Finding collision probability of hash function using modulo operation

Question

I have a hash function which maps elements from a set A to another set B. The size of the two sets are n and m respectively (with n >> m). The hash function is of the form -

$h: x' = x \; (mod \; m) \; | \; x \in A \;,\; x' \in B$

Thus, the elements in set B would be $\{0,1,2...(m-1)\}$. I want to compute the collision probability for any two elements in A ?

Any type of help would be highly appreciated.

Answer 1

The collision probability of Modulo hash function occurs for each couple of preimages located from a distance of $km$ for each integer $k<\frac{n}{m}$. But if $m$ doesn't divide $n$, there should be some side cases.

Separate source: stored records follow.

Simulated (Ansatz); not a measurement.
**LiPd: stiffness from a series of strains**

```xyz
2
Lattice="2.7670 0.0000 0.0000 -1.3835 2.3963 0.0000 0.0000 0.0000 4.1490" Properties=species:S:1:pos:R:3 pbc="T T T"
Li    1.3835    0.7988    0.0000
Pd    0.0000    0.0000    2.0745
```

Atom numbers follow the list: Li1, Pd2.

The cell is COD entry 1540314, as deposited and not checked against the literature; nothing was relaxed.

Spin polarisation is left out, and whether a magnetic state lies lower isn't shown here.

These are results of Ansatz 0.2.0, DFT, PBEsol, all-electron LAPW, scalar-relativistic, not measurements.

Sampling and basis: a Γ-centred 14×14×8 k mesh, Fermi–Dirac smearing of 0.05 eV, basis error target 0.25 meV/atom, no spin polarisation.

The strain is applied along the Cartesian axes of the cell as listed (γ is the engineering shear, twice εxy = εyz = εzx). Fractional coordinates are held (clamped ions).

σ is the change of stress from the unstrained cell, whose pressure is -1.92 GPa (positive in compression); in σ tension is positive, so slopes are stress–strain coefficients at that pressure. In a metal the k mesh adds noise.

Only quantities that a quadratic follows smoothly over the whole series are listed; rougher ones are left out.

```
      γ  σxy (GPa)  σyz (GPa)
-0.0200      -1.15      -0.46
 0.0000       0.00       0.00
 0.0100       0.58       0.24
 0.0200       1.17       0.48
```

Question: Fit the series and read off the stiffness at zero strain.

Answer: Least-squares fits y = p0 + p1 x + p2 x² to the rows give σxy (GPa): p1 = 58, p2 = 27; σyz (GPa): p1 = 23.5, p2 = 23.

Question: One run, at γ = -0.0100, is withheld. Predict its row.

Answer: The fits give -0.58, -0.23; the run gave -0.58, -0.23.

Let $k$ to be $\lfloor\frac{n}{m}\rfloor$

• For two elements where one's index is located beyond $km$, the number of eventualities sums to $\binom{1}{k}(n \mod[m])$
• If one element doesn't exceed this threshold or $m | n$, the occurences are just $\binom{2}{k}(m)$

To calculate the propability add up the two cases $P=P(Case_1)+P(Case_2)$ where $P(C_1\cap C_2)=0$ , the number to divide on is $\binom{1}{km}$ for the first case and $\binom{2}{km}$ in the other case.